Quaker Heritage Press > Online Texts > Isaac Penington's Works > Isaac Penington to Widow Hemmings (1672)
THERE are two or three scriptures now on my heart to lay before thee; and it is the desire of my soul, that thou mayst so know the Lord, and so receive his Son, as that thou mayst experience them.
The first is in Prov. 5:15: "Drink waters out of thine own cistern, and running waters out of thine own well."
The second is the words of Christ: John 7:38. "He that believeth on me, as the scripture hath said, out of his belly shall flow rivers (or streams) of living waters." For "there is a river the streams whereof make glad the city of God."
The third is that of John 4:14. where Christ signifies, that whosoever drinketh of the water which he giveth, shall never thirst more after water from without, but shall for ever thenceforward be satisfied with the springings up of the well of life from within.
To these I may add the precious promise of the sweet state of the gospel: Isa. 12:3. "Therefore with joy shall ye draw water out of the wells of salvation." The outward Jew drew the outward water from the outward wells: they had the upper springs, and the nether springs outwardly; but the inward Jew, in the light of the gospel day, draws inward water out of the inward wells with joy. The thirsting after it, when the soul could not meet with it, was a time of great sorrow and perplexity; but when the river of life is found, when the well of life is received, and the water springs up, the soul draws it from the spring, and drinks it with unspeakable joy. This metaphor, or similitude, is explained by the evangelist John, in chap. 7. ver. 39. The receiving of the Spirit, the receiving of the substance, belongs to the Christian's state, as the receiving of the figures did to the Jew's state. When the Spirit is received, the river, the well of life, is received; and then the waters thereof flow, and are drawn and drunk of. Now, the primitive Christians did receive the Spirit, not only in gifts and manifestations, but as a fountain of life and heavenly virtue dwelling within them. Rom. 8:9. And as he dwelt in them, so life sprang up from him, -- peace, joy, knowledge, virtue, wisdom, power, &c.; even the peace which passeth all man's understanding, and joy which is unspeakable and full of glory. The presence <495> of God was with these, and they knew the times of refreshment, even the times of consolation from the holy Comforter.

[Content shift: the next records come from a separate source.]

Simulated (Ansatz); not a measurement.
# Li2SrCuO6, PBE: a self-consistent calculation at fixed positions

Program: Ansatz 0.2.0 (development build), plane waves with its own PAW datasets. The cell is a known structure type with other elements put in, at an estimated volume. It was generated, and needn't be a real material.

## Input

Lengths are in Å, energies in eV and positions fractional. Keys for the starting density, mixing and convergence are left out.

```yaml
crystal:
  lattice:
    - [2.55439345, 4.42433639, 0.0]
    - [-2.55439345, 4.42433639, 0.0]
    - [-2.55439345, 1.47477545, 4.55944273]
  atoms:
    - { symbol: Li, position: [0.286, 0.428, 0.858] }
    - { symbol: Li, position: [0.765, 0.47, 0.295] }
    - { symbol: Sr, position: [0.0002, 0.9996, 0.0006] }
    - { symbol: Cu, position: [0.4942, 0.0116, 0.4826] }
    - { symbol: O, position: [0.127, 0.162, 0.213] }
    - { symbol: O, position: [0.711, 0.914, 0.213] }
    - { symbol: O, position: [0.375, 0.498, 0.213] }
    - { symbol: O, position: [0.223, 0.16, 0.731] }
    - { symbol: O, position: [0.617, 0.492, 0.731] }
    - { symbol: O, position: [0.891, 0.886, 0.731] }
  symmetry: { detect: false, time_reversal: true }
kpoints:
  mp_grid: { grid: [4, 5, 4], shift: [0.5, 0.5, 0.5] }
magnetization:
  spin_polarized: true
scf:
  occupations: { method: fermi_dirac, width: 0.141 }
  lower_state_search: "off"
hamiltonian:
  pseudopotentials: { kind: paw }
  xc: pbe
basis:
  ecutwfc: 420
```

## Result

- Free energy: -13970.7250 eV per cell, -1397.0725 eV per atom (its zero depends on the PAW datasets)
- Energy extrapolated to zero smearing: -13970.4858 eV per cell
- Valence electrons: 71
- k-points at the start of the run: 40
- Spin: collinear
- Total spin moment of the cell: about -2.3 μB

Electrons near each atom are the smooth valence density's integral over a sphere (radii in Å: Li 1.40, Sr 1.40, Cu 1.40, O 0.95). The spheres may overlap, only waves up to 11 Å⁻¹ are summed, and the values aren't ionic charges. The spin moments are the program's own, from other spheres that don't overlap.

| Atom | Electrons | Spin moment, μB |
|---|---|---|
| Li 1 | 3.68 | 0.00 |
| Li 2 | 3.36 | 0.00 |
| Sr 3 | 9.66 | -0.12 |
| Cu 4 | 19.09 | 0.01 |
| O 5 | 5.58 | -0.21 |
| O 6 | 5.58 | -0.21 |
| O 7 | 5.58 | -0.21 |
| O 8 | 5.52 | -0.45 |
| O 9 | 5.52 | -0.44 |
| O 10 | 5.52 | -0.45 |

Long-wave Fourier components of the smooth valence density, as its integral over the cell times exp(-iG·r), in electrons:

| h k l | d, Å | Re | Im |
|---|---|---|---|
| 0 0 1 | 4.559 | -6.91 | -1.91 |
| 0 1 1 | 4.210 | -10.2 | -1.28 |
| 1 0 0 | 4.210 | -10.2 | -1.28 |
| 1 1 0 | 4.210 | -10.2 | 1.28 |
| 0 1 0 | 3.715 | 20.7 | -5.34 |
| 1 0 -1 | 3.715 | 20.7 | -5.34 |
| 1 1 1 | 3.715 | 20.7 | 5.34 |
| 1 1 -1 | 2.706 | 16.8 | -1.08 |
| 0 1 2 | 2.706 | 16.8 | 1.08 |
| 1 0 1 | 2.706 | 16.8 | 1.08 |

These things are witnessed now again, in the preaching of the same everlasting gospel, by the same eternal Spirit and power which preached it at first. For though the vessels in which the power appears are contemptible now, to the professors and wise ones of this age, as they were then, to the professors and wise ones of that age; yet it is the same treasure of life which is hid, and at times is made manifest, revealed in and through the earthen vessels: blessed be the Lord! of whom is the excellency of the glory, and not of us, who are but instruments and vessels in his hand. Now, seeing the Lord hath given us to partake of the riches of his grace, and of the precious treasures of life in his Son, and of his everlasting kingdom, we cannot hold our peace; but are required of him to proclaim the day of the Lord, the day of the gospel, even the everlasting day, which never shall have an end; and invite to the waters of life, the pure, still streams of Shiloh, which our souls drink of, and are satisfied with; especially to such as now thirst after them, as our souls once vehemently did, and were near failing through the extremity of thirst; which thirst, or desire, for the nature of it (blessed be the Lord!), is not lost or extinguished, but satisfied. And so the spouse having heard the Spirit inviting to the waters, being taught by Him to come to and drink of the living streams, daily also enjoying life and sweetness therefrom, -- now she cries also to her fellow-travellers, to the weary and thirsty ones: Oh come, saith she, to the fountain of life, which I mourned after, and languished for want of! oh, taste the sweetness of my Beloved, for whom my soul fainted, when I could not find him! So that not only the Spirit of the living God saith, Come; but the bride also saith, Come; for the fountain is not now sealed any longer, but open through the tender mercies of our God, for every thirsty soul; that whosoever hath a will kindled in him by the Lord may come to drink of the water of life freely.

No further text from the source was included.